2/28/12

Porkchop (2010) Review

Partying, Mayhem and Gore... '80s Style

I know this may come as a surprise to some of you, but I watch a lot of low-budget shite, and when I sat down to watch Porkchop that's pretty much what I expected - low budget shite.  And that's what this movie delivered.  However, along with this shite, Porkchop also delivered some pure freakin' gold.  In fact, I couldn't believe how much I liked this movie.  It's like a bizarre combination of shit and gold... a golden shit nugget.  Porkchop is a golden shit nugget.

It's like everyone involved knows they're in a $10 000 movie so they don't take things too seriously or try to make it into something it's not.  It's an '80 slasher throwback not a cerebral art-house piece. The acting is atrocious which only adds to the appeal of the movie and some of the dialogue is so bad that it made me groan and then laugh out loud.  Maybe that's what makes this movie so appealing: the charisma of the actors.  They awkwardly deliver their crappy lines and then you feel compelled to laugh along with them because they're so likeable.

Porkchop is a tale of a killer and some campers.  That's pretty much the plot.  Six young acquaintances and an uncouth robot head out into the wilds of West Virginia to do some drinking and merrymaking.  Around the campfire a tale is told of a bulbous, redneck killer who wears the head of a pig upon his own and hunts those who intrude into his woods.  Only it isn't just a story.  It's true!  Porkchop lives and breathes and kills in these wooded hills of West Virginia and he begins hunting down these campers one by one.  After one of the ladies has sex with the robot, of course.

If you haven't noticed I liked this movie quite a bit.  I wish there were more boobies but not too many movies feature robot coitus, so it has that going for it.  Also one of the girls gets a chainsaw in the cooch which was good to see, or not good to see depending on your perspective.

So in conclusion, if you only see one '80s throwback slasher with robot-fucking this year, make sure it's Porkchop.  It truly is a golden shit nugget.

Wait!  I have to do a pun on the name Porkchop...  Porkchop, it truly is a choice cut.  A cut above?  Bloody good?  Ah whatever.

Violence Rating: 4 out of 5
Booby Rating: 3 out of 5


12 comments:

Alex Jowski said...

A killer pig-man AND robot fucking? I am so watching this movie NOW!

Sub-Radar-Mike said...

Wow, you know it's going to be good when even the screen shots look corny haha.

Bersercules said...

As I read your review I eagarly looked for one word! Boobies! Glad to see this movie has them! When I go to watch a movie I don't know if its gonna be good or bad but if it has boobies then its worth watching!

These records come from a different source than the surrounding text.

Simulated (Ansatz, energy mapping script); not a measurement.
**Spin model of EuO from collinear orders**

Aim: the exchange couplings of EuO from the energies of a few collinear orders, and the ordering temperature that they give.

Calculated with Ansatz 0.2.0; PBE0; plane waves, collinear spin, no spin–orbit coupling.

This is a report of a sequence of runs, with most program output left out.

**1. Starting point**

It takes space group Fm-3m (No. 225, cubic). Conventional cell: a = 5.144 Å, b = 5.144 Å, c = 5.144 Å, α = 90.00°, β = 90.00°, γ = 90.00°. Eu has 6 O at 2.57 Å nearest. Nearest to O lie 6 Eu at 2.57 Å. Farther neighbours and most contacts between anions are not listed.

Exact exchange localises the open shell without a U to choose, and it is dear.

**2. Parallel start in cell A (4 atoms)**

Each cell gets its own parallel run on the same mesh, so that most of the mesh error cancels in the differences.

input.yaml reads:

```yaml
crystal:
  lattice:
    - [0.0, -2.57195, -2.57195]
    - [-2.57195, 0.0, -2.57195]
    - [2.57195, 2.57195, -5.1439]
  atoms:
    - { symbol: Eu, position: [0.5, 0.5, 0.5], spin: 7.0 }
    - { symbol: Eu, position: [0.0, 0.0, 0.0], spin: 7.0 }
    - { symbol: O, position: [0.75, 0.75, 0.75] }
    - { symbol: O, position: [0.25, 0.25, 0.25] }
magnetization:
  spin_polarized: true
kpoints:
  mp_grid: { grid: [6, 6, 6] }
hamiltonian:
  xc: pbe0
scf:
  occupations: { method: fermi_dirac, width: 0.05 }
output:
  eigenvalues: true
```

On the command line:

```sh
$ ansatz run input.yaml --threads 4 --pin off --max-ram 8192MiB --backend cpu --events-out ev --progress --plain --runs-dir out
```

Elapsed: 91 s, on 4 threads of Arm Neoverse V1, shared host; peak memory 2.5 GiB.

(I like seeing the boobie ratings for movies too!)

The Angry Lurker said...

It's a bloody awful classic.......

DWei said...

How does one see out of another creature's head? I bet the inside tastes delicious though.

D4 said...

Alright, for the most part I'm not really feeling for it.. but the saw to the cooch, it's got me hooked.

Henry said...

I'm in it for the robot.

Ahem.

T. Roger Thomas said...

You're saying this movie has a robot, a cute girl in tall socks and horror? I might have to seek out this movie.

meandmythinkingcap said...

Indie movies are fun sometimes. This one, i have no words.

That Bastard From Bellingham said...

Worst part about it is that the robot looks like he has the most character out of all of 'em!

Plus this is now a perfect 80's movie. The only thing missing is a montage of some sort.

But it's got dat robot, redneck killers, saggy titties, pork helmets, teenagers fucking in the woods and laugh track provided by the viewer.

Time to get my hands on THIS 'un!

Alex DeLarge said...

Small budget horror films can't go wrong when there's nudity involved.

Bonjour Tristesse said...

So bad it's good. I might have to watch just for the robot sex.